Christmas Gifts for Your Pastor

15 December 2017

By David Guretzki 

Your Christmas shopping is nearly done – right? But have you thought about what to get your pastor this year?

If you’re really stuck on what to get your pastor, it’s a safe bet to go for the giftcard to her or his favourite bookstore or online book seller. It will definitely put a smile on any pastor’s face.

But let me suggest three other gifts you can give your pastor this Christmas season.

Gift #1: Gratitude.

We may assume that our pastors know they are appreciated, and perhaps you’ve even told them lately. Good for you. But we should be aware that many pastors labour in relative isolation, and sometimes wonder whether their efforts are paying off. Sure, they may hear the occasional, “Good message, Pastor!”at the door on the way out of church. But that’s easy to mistake, even if it’s genuine, as little more than Sunday morning politeness.

So why not take some time to sit down with a blank Christmas card, and think through some of the very specific things you might appreciate about your pastor. Perhaps he is a great listener, or has an amazing sense of humour. Or maybe you appreciate how expertly she helps to resolve conflict or how one particular message (or series of messages) spurred you forward in your own spiritual growth. Once you’ve identified one or two of those things, take the time to write these thoughts out and thank them very specifically.

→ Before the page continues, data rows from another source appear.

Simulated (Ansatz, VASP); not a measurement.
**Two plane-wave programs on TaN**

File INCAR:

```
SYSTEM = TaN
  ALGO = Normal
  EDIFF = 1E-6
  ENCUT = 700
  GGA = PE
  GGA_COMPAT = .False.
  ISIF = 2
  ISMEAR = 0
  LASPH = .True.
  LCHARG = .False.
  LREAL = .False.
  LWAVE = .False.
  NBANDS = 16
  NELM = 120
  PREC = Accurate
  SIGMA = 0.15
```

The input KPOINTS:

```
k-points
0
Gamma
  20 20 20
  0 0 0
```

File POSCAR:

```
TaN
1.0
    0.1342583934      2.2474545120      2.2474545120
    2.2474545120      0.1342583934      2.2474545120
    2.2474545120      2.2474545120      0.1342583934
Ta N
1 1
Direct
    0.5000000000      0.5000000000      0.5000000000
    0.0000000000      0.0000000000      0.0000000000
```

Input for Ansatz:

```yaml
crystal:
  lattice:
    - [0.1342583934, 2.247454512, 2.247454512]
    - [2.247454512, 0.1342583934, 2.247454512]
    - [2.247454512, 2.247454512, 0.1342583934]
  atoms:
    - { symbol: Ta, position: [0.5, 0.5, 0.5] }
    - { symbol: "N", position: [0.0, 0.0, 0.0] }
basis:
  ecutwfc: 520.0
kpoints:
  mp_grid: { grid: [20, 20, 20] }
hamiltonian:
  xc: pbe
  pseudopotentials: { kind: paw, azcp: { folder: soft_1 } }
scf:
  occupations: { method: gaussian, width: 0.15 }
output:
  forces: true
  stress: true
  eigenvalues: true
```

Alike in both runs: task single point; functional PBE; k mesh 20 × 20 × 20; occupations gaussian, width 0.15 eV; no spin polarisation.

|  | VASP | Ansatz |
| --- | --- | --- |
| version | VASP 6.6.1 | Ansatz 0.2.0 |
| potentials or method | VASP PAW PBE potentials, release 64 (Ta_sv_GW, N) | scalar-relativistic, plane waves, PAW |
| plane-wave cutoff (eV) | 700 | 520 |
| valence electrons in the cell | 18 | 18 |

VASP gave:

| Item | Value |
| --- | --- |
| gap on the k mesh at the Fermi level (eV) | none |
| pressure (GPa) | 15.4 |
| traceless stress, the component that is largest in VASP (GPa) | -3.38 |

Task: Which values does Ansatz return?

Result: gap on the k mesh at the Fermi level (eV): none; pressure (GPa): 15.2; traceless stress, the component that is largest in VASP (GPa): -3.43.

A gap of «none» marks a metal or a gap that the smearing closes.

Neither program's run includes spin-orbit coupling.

Or better yet, take your pastor aside and speak these things directly to them.

In short, heartfelt, authentic words of thanks can do wonders.

Gift #2: Your Generosity.

You might think I’m pressuring you to put an extra cheque in the offering plate this Christmas. And I won’t deny that year-end is often a needy time for congregations, and pastors can sometimes feel the stresses when a church is running behind budget. So by all means, be as generous as you can be in your charitable giving.

The fact is, however, your pastor likely will never know you’ve given something extra in the offering plate. Most pastors don’t have access to such information, and many simply don’t want to know. So the extra financial gift, while perhaps indirectly encouraging to your pastor, is really between you and the Lord.

What I’m really talking about is challenging us all to think about how we can extend our generosity in ways that are directly applicable to our pastors.

Pastors are often exhausted by the time the Christmas season is over. So it may be good to consider how you might help them get a needed rest or break in the new year. Maybe you have access to a winter cabin, or a time-share where your pastor and spouse could take a short break in the new year?

Or maybe your pastor is a fan who rarely gets to go to a professional game or a symphony concert? Why not get some good tickets and send your pastor and spouse on their way?

Or maybe you have a skill or trade  you could offer? To fix that jammed garage door, or to help with replacement of that cracked window in the pastor’s porch?

Or maybe you are an accountant and could offer to do the pastor’s taxes for free? The sky’s the limit in how we can offer tangible generosity to our spiritual shepherds. Which leads me to the last gift . . .

Gift #3: Your Giftedness.

There’s one more gift we all have that we all can give: Our own spiritual giftedness.

Scripture teaches us that all members of the Body of Christ have been spiritually gifted. Some, like your pastor, are likely gifted to teach and preach and care. But all of us are also gifted, whether as helpers or administrators, or as givers or discerners. Given that a pastor’s main job is to ensure the flock is equipped to use their gifts (see Ephesians 4), one of the best gifts we can give our pastor is the offer and effort to put our own gifts to work.

The good thing is that in offering this gift to a pastor, we are also offering it to God.

Now maybe you’re frustrated that no one is recognizing your gifts or asking you to make use of them. If you haven’t been asked to this point, probably you won’t be asked any time in the near future either.

So instead of waiting for someone to ask, why not make an appointment with your pastor to ask how you might serve? Indeed, there’s probably little else that warms your pastor’s heart more than for his or her flock members to offer their service to the congregation or community.

Pastors are often taken off guard by the offer to serve because they are so used to being the one serving, so don’t be offended if your pastor doesn’t answer right away. But you can be confident your pastor will take your offer seriously—and will get back to you.

In the meantime, the offer to serve may do more to give your pastor a merry Christmas than anything else you could have offered—though they will still really appreciate the giftcard for books!